Fig. 1: is a schematic illustration of a production line for implementing a method of producing a decorative floor covering according to a first embodiment of the invention;

Fig. 2: is a schematic illustration of a production line for implementing a method of producing a decorative floor covering according to a second embodiment of the invention;

Fig. 3: is a schematic illustration of a production line for implementing a method of producing a decorative floor covering according to a third embodiment of the invention;

Fig. 4: illustrates a possible way of applying a relief on top of a decorative floor covering;

Fig. 5: is a schematic illustration of a production line for implementing a method of producing a decorative floor covering according to a fourth embodiment of the invention;

Fig. 6: is a schematic illustration of a production line for implementing a method of producing a decorative floor covering according to a fifth embodiment of the invention. Detailed Description of Embodiments

[0024] It will be understood that the following description and the drawings to which it refers describe by way of example several embodiment of the proposed invention for illustration purposes. This description of preferred embodiments shall not limit the scope, nature or spirit of the claimed subject matter.
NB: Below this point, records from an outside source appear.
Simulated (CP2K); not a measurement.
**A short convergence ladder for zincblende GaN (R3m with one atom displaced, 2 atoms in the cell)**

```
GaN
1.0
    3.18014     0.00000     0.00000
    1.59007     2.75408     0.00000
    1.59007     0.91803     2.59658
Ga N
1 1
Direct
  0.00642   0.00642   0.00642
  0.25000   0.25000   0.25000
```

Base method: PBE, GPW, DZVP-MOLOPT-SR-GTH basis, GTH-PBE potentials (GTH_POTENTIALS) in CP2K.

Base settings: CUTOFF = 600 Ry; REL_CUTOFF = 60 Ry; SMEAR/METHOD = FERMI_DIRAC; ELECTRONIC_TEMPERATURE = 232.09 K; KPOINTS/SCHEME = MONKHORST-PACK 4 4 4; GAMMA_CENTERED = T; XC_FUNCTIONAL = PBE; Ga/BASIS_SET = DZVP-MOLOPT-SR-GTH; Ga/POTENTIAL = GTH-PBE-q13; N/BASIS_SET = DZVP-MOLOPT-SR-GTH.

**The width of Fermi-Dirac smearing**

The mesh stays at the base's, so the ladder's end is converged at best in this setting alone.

[0025] Fig. 1 illustrates a first embodiment of the proposed method for producing a decorative floor covering. A multilayer printing substrate is provided in the form of a core structure 10 comprising a support layer 12 coextruded with an adhesive-receiving layer 14. Thermoplastic melt streams 16, 18 are guided from respective extruders 20, 22 to the co-extrusion die 24, where the printing substrate 10 is formed. The support layer 12 is illustrated in this example as a monolayer but it could be replaced by a multilayer structure, provided that the two-manifold die is replaced by a suitable multi manifold die.

[0026] Downstream of the co-extrusion die 24, adhesive 25 is digitally printed on the printing substrate (here: core structure 10) using digital printing equipment 26, thus generating a one-, two- or three-dimensionally patterned adhesive layer 28 that forms a decorative motif. The adhesive 25 is an electron-beam-curable polyurethane (PU) and/or acrylate composition, free (or at least substantially free) from any photoinitiator.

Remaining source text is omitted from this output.